I Watch Films: The Karate Kid (1984)
The Karate Kid (1984)
Daniel LaRusso’s mother moves them from New Jersey to Los Angeles, so he has to start again at high school. They live in an apartment block, whose handyman is an eccentric Okinawan immigrant, Mr Miyagi. He’s kind and helpful. It turns out there’s a definite class element to groups at school, and Daniel’s on the poor side and gets bullied. He makes friends with Ali Mills, and this makes things worse as her ex- Johnny Lawrence makes him a target. Johnny is the top student at the Cobra Kai karate dojo run by John Kreese, a Vietnam War veteran who makes strength and winning the only virtues.
At the Halloween dance Daniel squirts water on Johnny as payback for the bullying; chased back to the apartment block by Johnny and his friends they’re confronted by the short, elderly Mr Miyagi who effortlessly defeats them with martial arts. Mr Miyagi takes Daniel to talk to Kreese who is aggressive, saying that Daniel should look after himself. Mr Miyagi retorts that one on one fine, but five on one is unfair. He suggests Daniel enter the All-Valley Under-18 Karate Championship, where he can face the Cobra Kai students on fair terms. With six weeks to go Mr Miyagi starts to train Daniel.
The training begins as Daniel doing odd jobs for him, waxing his old cars – wax on, wax off. The film takes a while to explain, it’s when Daniel complains that Mr Miyagi shows that the repetitive motions have trained him. They start to bond, Daniel learning about Mr Miyagi’s past – in World War 2 he served in the US Army, but his wife and child died in a US internment camp. On Daniel’s 18th birthday he gives him one of his classic cars and a gi to fight in.
At the tournament Daniel does well to the surprise of Cobra Kai and the audience, reaching the semi-final. Kreese instructs Bobby, Daniel’s opponent, to do a dangerous attack to the knee, which disqualifies Bobby but injures Daniel. Daniel has Mr Miyagi do a pain relief technique seen earlier, and is able to return for the final against Johnny. With the match drawn, Kreese tells Johnny to attack Daniel’s knee. In the final point, Daniel, only able to put his weight on one leg, does a Crane stance from earlier in the film and wins, gaining the respect of Johnny.

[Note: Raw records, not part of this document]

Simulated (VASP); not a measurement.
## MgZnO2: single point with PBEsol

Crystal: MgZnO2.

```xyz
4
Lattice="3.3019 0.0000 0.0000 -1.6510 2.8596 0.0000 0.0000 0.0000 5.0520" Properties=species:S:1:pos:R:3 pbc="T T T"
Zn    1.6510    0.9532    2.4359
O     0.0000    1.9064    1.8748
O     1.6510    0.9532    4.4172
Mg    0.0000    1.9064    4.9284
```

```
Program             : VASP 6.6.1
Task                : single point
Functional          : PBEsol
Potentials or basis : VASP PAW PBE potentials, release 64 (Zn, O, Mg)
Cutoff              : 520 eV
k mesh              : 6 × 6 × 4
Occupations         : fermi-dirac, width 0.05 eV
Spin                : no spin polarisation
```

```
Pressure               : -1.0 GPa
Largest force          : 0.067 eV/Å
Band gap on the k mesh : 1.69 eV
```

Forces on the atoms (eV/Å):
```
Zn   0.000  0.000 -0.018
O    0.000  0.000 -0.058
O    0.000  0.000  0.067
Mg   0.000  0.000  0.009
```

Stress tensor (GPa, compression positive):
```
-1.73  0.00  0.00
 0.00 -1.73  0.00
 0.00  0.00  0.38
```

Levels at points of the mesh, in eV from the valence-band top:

This is a fairly simple and straightforward story – boy comes to new town, gets bullied, finds a mentor, defeats bullies gaining their respect. There’s a couple of interesting elements – the intrusion of class, Daniel’s living with his single mother in an apartment block in Reseda, Johnny and Ali are from large houses in Encino, a smarter neighbourhood. This often comes in in American teen dramas of the 80s. The other is that both Kreese and Miyagi are veterans. Miyagi’s war was a tragedy, and he values spiritual strength, while Kreese’s war is his whole personality, and violence, ruthlessness and physical strength is uppermost.